We live in an age of big data, where the platforms and devices we use to help us manage our social networks, indeed our entire lives, are talking to each other more and more.

A broken mirror

 

When it works, it’s brilliant. When it doesn’t, our lives can be affected in ways we can’t even imagine, often for the worse. Take Lacie from Black Mirror: Nosedive (2016). She’s just a young woman trying to navigate modern life, but in the dystopian future imagined by Charlie Brooker it’s your personal popularity score that determines your life chances. People rate each other on every social interaction and wear special augmented reality contact lenses that tell them who’s worth knowing and who isn’t.

Lacie’s life starts going off the rails as she makes desperate attempt after attempt to get her score up to a 4.5 to land her dream home. Should we let technology get out of hand like that? Do we even have the power to influence what technologies we live with and how they are used? Should we develop a code of ethics for technology?

Key ideas

Despite its candy colours, the future mapped out by Black Mirror is a dark one. It reminds us of Orwell’s 1984, where everyone spies on everyone else, big brother is always watching you, and you don’t know who to trust.
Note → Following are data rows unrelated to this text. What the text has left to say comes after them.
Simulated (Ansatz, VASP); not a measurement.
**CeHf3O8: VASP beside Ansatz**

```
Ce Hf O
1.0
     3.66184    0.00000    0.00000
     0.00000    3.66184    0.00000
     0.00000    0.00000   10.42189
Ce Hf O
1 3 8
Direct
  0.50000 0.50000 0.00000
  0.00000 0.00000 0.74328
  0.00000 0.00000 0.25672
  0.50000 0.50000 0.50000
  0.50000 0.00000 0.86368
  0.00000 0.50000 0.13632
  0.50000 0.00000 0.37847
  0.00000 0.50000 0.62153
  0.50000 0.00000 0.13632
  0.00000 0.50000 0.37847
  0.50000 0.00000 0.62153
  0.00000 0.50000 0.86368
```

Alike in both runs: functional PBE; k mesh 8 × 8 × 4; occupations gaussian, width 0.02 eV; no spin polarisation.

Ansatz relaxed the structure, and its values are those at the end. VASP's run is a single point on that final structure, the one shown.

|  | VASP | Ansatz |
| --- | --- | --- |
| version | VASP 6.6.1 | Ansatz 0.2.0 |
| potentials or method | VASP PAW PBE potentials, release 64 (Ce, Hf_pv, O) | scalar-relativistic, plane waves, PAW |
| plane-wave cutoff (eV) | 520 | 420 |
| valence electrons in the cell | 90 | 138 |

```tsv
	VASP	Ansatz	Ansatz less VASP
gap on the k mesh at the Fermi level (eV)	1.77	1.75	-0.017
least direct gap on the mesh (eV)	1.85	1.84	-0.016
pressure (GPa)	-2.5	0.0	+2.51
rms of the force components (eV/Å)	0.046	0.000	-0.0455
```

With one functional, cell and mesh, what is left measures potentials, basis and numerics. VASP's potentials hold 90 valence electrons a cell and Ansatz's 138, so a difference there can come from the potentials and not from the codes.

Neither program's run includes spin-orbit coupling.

How far are we really away from this scenario becoming our own reality? We’re constantly curating ourselves on social media. On Instagram, the number of followers you have shows how popular you are; YouTube followers have become a unit of currency. But it’s not just the people we know about who are spying on us; Governments and corporations have access to our data, and the more content we produce on social media, the more they know about us.

Are we sleepwalking into a ‘Surveillance Society’, as the Canadian scholar David Lyon suggests?

Black Mirror features futuristic technological scenarios where it seems like technology has taken on a life of its own – with extreme consequences. But this isn’t how we see the gadgets that form part of our everyday lives. In fact, tech companies don’t want us to really see technology at all. One of Nokia’s marketing slogans is “It’s not technology, it’s what you do with it”. Apple is making its consumer gadgets slimmer, sleeker, shinier all the time. It’s almost as if they are disappearing into thin air.

Technology itself is neutral; it’s about how we use it that counts. This is called the neutrality thesis, and most of the time, it seems to work. Think about the atomic bomb or drones - these are technologies where negative consequences for human beings are built into their very design, no matter how they are used.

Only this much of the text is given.